Much has been said in commendation of two branches in a legislature, and of the advantages resulting from their being checks to each other. This may be true when applied to state governments, but will not equally apply to a national legislature, whose legislative objects are few and simple.
Whatever may be said of congress, or their conduct on particular occasions, the people in general, are pleased with such a body, and in general wish an increase of their powers, for the good government of the union. Let us now see the plan of the national government on the score of expense. The least the second branch of the legislature can consist of is 90 members — The first branch of at least 270. How are they to be paid in our present impoverished situation? Let us therefore fairly try whether the confederation cannot be mended, and if it can, we shall do our duty, and I believe the people will be satisfied.

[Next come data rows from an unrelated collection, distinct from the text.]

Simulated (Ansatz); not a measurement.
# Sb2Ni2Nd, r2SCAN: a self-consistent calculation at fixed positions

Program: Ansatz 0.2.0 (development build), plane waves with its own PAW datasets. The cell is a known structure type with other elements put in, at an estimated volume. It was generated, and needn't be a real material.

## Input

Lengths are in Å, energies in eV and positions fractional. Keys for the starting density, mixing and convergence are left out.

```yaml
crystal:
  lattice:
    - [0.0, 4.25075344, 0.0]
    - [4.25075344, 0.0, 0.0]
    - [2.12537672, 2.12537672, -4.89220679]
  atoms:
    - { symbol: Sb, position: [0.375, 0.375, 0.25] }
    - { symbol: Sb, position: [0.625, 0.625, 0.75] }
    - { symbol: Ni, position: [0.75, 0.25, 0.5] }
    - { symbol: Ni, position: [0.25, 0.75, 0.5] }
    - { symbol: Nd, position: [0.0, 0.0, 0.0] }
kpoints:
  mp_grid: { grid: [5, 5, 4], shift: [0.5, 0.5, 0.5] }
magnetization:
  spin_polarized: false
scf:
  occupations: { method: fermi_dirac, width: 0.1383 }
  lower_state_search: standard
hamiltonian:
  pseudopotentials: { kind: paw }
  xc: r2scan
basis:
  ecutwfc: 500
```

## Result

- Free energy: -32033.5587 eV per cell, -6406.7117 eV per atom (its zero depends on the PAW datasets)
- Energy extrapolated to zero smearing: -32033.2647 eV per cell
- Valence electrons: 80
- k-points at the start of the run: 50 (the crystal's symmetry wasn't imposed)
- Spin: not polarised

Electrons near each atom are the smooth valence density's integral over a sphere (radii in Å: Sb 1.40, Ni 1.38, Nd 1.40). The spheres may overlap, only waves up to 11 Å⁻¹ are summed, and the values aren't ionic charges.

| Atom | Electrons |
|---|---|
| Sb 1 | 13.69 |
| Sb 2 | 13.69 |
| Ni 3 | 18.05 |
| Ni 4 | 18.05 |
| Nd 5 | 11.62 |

Mr. Wilson first stated the difference between the two plans.
Virginia plan proposes two branches in the legislature.
Jersey a single legislative body.
Virginia, the legislative powers derived from the people.
Jersey, from the states.
Virginia, a single executive.
Jersey, more than one.
Virginia, a majority of the legislature can act.
Jersey, a small minority can control.
Virginia, the legislature can legislate on all national concerns.
Jersey, only on limited objects.
Virginia, legislature to negative all state laws.
Jersey, giving power to the executive to compel obedience by force.
Virginia, to remove the executive by impeachment.
Jersey, on application of a majority of the states.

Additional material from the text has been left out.